Friday, September 11, 2009

Reflections

 

Today has been very busy and I haven't had time to post much at all.  This post will be cross-posted on all blogs, but I feel it is important enough to be posted like that.

Eight years ago, our nation changed.  A horrific series of attacks changed the very core of who we are.  The sound of an airplane overhead has a whole different meaning.  Each anniversary, I am saddened at the memory.  It is so fresh - if hardly feels like eight years have passed.  

A few years before, I lived just miles from the Pennsylvania field as I was a camp cook and counselor.  I haven't gone back.  I don't think I can.  Just three years after the attack, we awoke to find a small plane had crash landed across the street from our home in Tennessee. 


Where were you on that fateful day?  I would love to hear your story.  Here's mine.

Hubby and I had just moved to Tennessee.  I had my first full-time teaching job in a middle school.  The day of the attack, I was welcoming my 8th grade choir.  They told me that we were under attack.  I thought they were pulling a prank on me.  What they said just sounded so unbelievable.  I was having a rocky year with this group and wouldn't be surprised by a prank, so we sang.  Class as usual.  Part way through class, the principal made an announcement and I turned on the tv to hear the news.  I honestly don't remember much after that.  I don't remember if we had an early dismissal.  I don't remember teaching any other classes.  I do remember going into my friend, Becky's, classroom to watch the news.  I remember an announcement asking us to turn off the tv's to help the kids cope better - I don't think anyone listened, we were all too frightened.  I know a lot of kids went home.  I remember watching the news all night, shaking.  For months after, news reports and rumors kept coming explaining how if there a nuclear attack, we would be high up on the list of probable targets due to our proximity to Oak Ridge labs.

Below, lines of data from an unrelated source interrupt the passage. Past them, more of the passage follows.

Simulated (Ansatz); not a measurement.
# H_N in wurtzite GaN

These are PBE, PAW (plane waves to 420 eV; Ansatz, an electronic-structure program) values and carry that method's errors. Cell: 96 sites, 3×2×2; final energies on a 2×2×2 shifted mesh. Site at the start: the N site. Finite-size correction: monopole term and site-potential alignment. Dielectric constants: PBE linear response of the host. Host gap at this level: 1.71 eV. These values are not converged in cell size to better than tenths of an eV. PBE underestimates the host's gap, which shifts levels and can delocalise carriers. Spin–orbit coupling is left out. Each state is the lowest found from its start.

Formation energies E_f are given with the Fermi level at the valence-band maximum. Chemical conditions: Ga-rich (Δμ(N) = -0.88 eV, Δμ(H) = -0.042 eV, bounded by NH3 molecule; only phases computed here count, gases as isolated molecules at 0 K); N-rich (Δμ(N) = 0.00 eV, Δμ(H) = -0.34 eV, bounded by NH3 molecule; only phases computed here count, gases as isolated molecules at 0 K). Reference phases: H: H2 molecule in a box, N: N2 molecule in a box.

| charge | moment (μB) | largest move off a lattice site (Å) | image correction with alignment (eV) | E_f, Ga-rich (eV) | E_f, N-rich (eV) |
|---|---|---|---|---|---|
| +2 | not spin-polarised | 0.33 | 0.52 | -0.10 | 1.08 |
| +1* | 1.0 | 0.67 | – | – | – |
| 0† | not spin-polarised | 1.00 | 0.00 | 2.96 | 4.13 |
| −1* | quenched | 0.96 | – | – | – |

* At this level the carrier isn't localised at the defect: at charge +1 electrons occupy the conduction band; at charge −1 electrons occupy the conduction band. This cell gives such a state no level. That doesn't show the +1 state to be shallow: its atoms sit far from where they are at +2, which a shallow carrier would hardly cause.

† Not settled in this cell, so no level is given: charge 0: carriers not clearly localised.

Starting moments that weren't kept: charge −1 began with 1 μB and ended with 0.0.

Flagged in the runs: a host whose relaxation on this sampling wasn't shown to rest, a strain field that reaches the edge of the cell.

I remember the panic.  I remember emergency kits being prepared for homes - grocery stores selling out of water and canned goods.  I remember the brave volunteers who traveled to New York and Pennsylvania to help.  I remember feeling panic each time the Air National Guard helecopters flew over en route to base.

I remember the flags hanging at every house.  I remember how America bonded and became stronger through the pain.  America has changed, but not all for the worse.  Remembering is painful, but we must Never Forget.